Authors’ Virtual Tour: Gregg Cusick, featured author

Gregg Cusick, author of My Father Moves Through Time Like a Dirigible and Other Stories

I’ve been chuckling to myself. Seems like I’ve called this a Virtual Authors’ Tour (as have others). So, what is a Virtual Author? Hmm? Well, in this installment, I would like to introduce you to a writer who is quite real and very excited about having his first book published.

Gregg Cusick and I “met” a few years ago after our stories appeared in Short Story America. Ever since, we’ve exchanged enthusiastic comments. I’ve been eagerly waiting his collection and intend on placing the book on the top of my reading pile once it arrives. You should, too.
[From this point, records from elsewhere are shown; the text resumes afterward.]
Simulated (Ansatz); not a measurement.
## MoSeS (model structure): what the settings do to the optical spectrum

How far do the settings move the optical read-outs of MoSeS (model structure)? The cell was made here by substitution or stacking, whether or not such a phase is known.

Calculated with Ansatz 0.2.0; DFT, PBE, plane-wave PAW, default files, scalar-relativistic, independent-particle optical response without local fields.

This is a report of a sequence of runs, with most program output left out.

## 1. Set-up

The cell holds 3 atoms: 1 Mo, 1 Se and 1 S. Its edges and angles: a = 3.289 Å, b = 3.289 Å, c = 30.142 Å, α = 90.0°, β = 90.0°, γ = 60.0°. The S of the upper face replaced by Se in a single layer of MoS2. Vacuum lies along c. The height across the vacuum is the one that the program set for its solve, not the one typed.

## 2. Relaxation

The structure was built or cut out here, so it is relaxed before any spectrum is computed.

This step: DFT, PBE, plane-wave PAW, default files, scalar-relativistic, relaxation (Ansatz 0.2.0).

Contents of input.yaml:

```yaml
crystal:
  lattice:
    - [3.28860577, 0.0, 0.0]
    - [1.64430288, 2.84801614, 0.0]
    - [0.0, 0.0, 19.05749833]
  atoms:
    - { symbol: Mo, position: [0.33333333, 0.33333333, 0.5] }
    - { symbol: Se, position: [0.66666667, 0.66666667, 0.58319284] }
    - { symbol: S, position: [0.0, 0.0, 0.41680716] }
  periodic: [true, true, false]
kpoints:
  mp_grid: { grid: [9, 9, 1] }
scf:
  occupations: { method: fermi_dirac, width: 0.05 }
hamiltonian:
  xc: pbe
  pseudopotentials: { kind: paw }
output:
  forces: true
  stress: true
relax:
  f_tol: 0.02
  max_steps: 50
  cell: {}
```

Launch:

Gregg has received great acclaim for his short fiction. He is a winner of the Lorian Hemmingway Short Story Competition, Florida Review’s Editor’s Prize, Ernest Hemingway Festival Fiction Prize, E.M. Koeppel Award, Robert Ruark Fiction Prizes, as well as many other prestigious contests. He holds a master’s degree in Creative Writing from North Carolina State University, where he later taught composition, and has had 25 stories published in literary journals and anthologies, 14 of which will appear in his new collection: My Father Moves Through Time Like a Dirigible and Other Stories (Livingston Press of the University of West Alabama), to be released October 1, 2014.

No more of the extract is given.